This morning when I was making my daily blog rounds I happened across a post over at Losing Sanity that struck a real chord with me, body image in society. Now specifically Johanna was talking about her young daughter, which is something that is not familiar territory to me unless you count the fact that I was once upon a long ago an impressionable young girl. Still reading her post brought up all of my very strong feelings about being fat in our society.
Now I have talked in the past about, as Johanna called it, the dreaded three letter word. Fat. Fat is an ugly hateful damaging word, unless you are using it in that weird hip hop 90's form in which it means cool. I was never one of those people, so we will go with the former definition of the word.
I try very hard to not let that word have power over me. Yes I am fat. I am not as fat as I once was and will not be this fat in the future, but I am still fat for now. I can allow this to be damaging to me or I can not. I can allow it to be my defining feature or not. I prefer the not option.

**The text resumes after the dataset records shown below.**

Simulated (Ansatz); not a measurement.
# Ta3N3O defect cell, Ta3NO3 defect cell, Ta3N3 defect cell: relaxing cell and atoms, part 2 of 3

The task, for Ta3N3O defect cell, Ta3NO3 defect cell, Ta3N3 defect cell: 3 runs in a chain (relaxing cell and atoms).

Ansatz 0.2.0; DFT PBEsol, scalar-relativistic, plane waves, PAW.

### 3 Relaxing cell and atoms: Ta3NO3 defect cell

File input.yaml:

I have other incredibly wonderful adjectives in my life. I am smart, I am beautiful, I am talented, I am creative, I am inspirational, I am loved, and a hundred more positive words, all of which define me much more clearly than the word fat ever will.
This is all easy enough for me to say. Well no it is not easy, it took me until I was nearly 30 to say it and mean it, but where I am now it is easy to say. I am a mature mostly rational adult. I can see past all the media bullshit and celebrity air brushing lies to that fact that my physical size doesn't mean squat about who I am as a person.
I can say that now. I damn sure couldn't have said that ten years ago. I especially couldn't have said it twenty years ago. Back then I can't even blame it on media influence causing my insecurities. I didn't watch popular television (other than cartoons) or listen to pop music. I never read magazines like Seventeen or Teen Vogue because I wasn't allowed to. I didn't even go to girlfriends houses and look at these types of materials until I was in my early teens, and I knew I was fat when I was at least 10.
I came upon the fact that fat was frowned upon before I had blatant media influence. I mean I am sure it was subliminally in what media I did see, but it wasn't so brow beating at the time. Sure I also had family influences. My mother was a serial dieter and my grandmother was constantly complaining about my weight. That had something to do with how my body image was developed. Ok it had a lot to do with it, but I have this nagging feeling that the fat talk didn't start until I was in middle school.
Even outside of my family, you get these sorts of messages from the time you are little, and slowly they build up. What is the first thing you say to a little girl when you see her? Normally it is "My don't you look pretty today." or some variation on that. You talk to little girls about being pretty and dressing up and things of that nature. Most people don't go up and talk to little girls about what they like to read, or about sports, or about anything that doesn't have to do with what they look like. This stresses at a young age that body image is important, even if the little girl doesn't realize it.
I am fairly certain though that my biggest influence was my peers. I am certain that they were not nearly as sheltered from the media as I was, and well they were always tinier than me. I towered over them in height until I was almost in high school, so my weight was always higher than theirs.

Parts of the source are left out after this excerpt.